What Will Be Minimum And Maximum Pensions Of Government Employees Under Unified Pension Scheme
New Delhi: The Unified Pension Scheme (UPS) combines features of New Pension System (NPS) and the Old Pension Scheme (OPS) which will be applicable from next year, with a requirement of 25 years of service for an employee to be eligible for a full pension.
Employees who retire in 2029 or later will qualify for a full pension since the UPS is available as an alternative to the NPS, introduced in 2004. Those retiring before completing 25 years of service will receive their pensions on a pro-rata basis. Nonetheless, the minimum pension is fixed at Rs 10,000 for individuals who have completed a minimum of 10 years of service.

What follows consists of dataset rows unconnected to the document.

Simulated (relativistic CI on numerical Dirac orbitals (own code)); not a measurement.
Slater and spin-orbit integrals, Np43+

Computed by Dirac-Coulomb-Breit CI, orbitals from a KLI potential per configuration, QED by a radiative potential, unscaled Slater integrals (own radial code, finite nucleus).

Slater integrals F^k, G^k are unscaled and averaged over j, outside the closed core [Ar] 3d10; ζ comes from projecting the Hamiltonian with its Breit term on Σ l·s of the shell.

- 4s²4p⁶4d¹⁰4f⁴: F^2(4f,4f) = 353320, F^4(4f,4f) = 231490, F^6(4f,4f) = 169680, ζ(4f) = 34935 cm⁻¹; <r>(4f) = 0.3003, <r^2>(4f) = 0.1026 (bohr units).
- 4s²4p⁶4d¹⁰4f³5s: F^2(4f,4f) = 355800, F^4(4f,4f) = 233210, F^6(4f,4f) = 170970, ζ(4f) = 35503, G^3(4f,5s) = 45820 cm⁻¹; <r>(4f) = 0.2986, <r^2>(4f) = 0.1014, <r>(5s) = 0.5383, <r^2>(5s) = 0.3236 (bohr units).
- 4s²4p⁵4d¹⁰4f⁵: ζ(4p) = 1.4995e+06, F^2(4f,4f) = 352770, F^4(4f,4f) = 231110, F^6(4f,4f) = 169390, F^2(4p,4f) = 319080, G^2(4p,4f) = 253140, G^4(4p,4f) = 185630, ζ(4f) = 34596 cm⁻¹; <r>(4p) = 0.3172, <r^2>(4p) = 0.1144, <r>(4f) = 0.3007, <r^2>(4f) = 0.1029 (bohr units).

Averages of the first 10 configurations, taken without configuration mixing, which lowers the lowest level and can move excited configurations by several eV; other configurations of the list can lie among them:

How Will Be Pension Calculated Under UPS
The introduction of the 8th Pay Commission is anticipated in 2026, although this is currently speculative since the government has not yet announced its formation. The commission will offer recommendations for implementation subject to Cabinet approval. The term of the 7th Pay Commission is set to end on December 31, 2025.
If reports are to be believed, the 8th Pay Commission’s pay matrix is likely to be prepared using a fitment factor of 1.92. With this fitment factor, the current minimum salary for Level 1 under the 7th Pay Commission, which is Rs 18,000 with a grade pay of 1800, could be revised to Rs 34,560. The maximum salary for Level 18, the highest pay scale in the central government fixed for the position of cabinet secretary, is currently Rs 2.5 lakh. The pay scale hierarchy consists of 18 levels, with Level 18 being the top tier. Based on a fitment factor of 1.92, the maximum salary in the government sector may be revised to Rs 4.8 lakh under the 8th Pay Commission, reports FE.
What Will Be The Minimum And Maximum Pension Under Unified Pension Scheme?
Under the Unified Pension Scheme (UPS), the pension is determined at 50% of the average monthly salary during the 12 months before retirement. For instance, as full pension eligibility under the UPS requires 25 years of service, the initial group of pensioners qualifying for a full pension will retire in 2029, marking 25 years of service. This schedule coincides with the shift from the Old Pension Scheme (OPS) to the New Pension System (NPS) in January 2004, following the discontinuation of the OPS.
Should the 8th Pay Commission be enacted in January 2026, as anticipated by central government employees, the minimum wage is expected to be Rs 34,560, with the maximum reaching up to Rs 4.8 lakh. Additionally, employees are projected to benefit from five DA increments to their salaries before January 2029, coinciding with the retirement of the initial group of employees appointed in 2004. With a projected 4% hike at each interval, the DA is estimated to constitute 20% of the basic salary by that time.
For a salary of Rs 34,560, a 20% DA would add Rs 6,912, making the pension Rs 20,736, as it is calculated as 50% of the basic salary plus DA, for those in Level 1. Similarly, for a salary of Rs 4.8 lakh, with a DA of Rs 96,000, the pension for those in Level 18 would be Rs 2,88,000, which is 50% of their last drawn salary in January 2029.